"We will remake our future so it is as beautiful as our past, but to take this path we need to prepare ourselves, discipline ourselves and believe in ourselves. If we have to start again, working in the sand, with dedicated teachers, then so be it."
The former Australian of the Year (1992) was the first Aboriginal to become a school principal.
I didn't know that until I Googled him. I knew he founded the band Yothu Yindi.
Love this song which was co-written with Paul Kelly: Treaty (1992 Best Song of the Year ARIA)
These guys are basically cultural superheroes in Australia - or were once. They even got a treaty promise from then Prime Minister Bob Hawke.
Of course, it didn't happen. The Australian Constitution is a fearful creature which assures the Constitutional Monarchy, Massive Government and well, I suppose they did manage to change it to recognize the Aboriginal people as citizens in 1967.
Yothu Yindi's song was a powerful political statement that resonated in the hearts and minds of many Australians - perhaps a band of "illegal asylum seekers" or "queue jumpers" (Joke! I see them as refugees if they have a legit claim to asylum) should put out a hit song, hey? I'm sure Channel Ten's Australian Idol could feature them in their upcoming season - or even Seven's new talent X Factor.
Culture actually makes culture - it's organic. Politicians they react to culture and if people feel fear it's easy to fear monger than to allay fears - isn't that how WWII started?
It's amazing the impact poets have on a society - if there's no poetry in a person there's probably one hell of a lot of arrogance and ignorance.
There's a lot of poetry in Galarrwuy Yunupingu - and he learned his ABC's drawing the alphabet with a stick in the sand!
On the weekend, he wrote a column in the Weekend Australian about education which contains some really good power points.
Pity the newspaper didn't put it up online so I could link to it.
I'll just quote a few lines.
He starts:
"The first time I heard the word "school" I was about seven, living with my extended family on the Gove Peninsula in the Northern Territory under the strict eye of my father. I spoke no English and knew no white people."
He goes on to explain how he only went to school out of respect for his father who decided that it was as necessary to learn the white man's language and culture as it was to maintain his traditional heritage and language.
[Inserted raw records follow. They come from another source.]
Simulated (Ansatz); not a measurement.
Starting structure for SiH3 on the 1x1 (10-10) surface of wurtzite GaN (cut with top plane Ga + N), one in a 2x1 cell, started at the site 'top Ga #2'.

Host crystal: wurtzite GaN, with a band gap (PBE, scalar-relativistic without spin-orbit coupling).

Yunupingu explains how his father was taking his lead from an ancestoral hero named Ganbulabula who made a habit of looking up and to the future.
I don't know but this sounds like a worthy kind of Australian hero to me - don't you think? I think that as we head to a national election politicians generally should keep these few things in mind as they formulate the words they speak and policies for our future.
At the recent X/Media conference I attended there was an Indian entrepreneur, a former journalist, who is busying himself with building a comics/animation studio that produces native stories about the superheroes from their ancient culture.
Gotham Chopra's Liquid Comics is collaborating with the likes of John Woo and Guy Ritchie, Nic Cage and Hugh Jackman in a fight against terrorism - yes you heard me!
He explained how as a TV journo a few weeks before 9/11 he was in Pakistan visiting an Islamic school to talk to the Imam about whether the fears of the West were justified. The school had a large poster of Osama Bin Laden on the wall. Chopra was on a plane bound out of New York when the planes struck the Twin Towers. His plane was diverted and he made his way to Ground Zero to cover the story and then help out as a volunteer.
But it was something he saw in Pakistan which made him think: Where the hell was Superman? He could've stopped this.
He had talked to a student, a boy who was wearing a Superman t-shirt, at the school. And the Imam then answered his question about whether the West need fear with another question. "Who do you think should be afraid of who?" - he was referring to cultural domination as an act of terrorism against their heritage.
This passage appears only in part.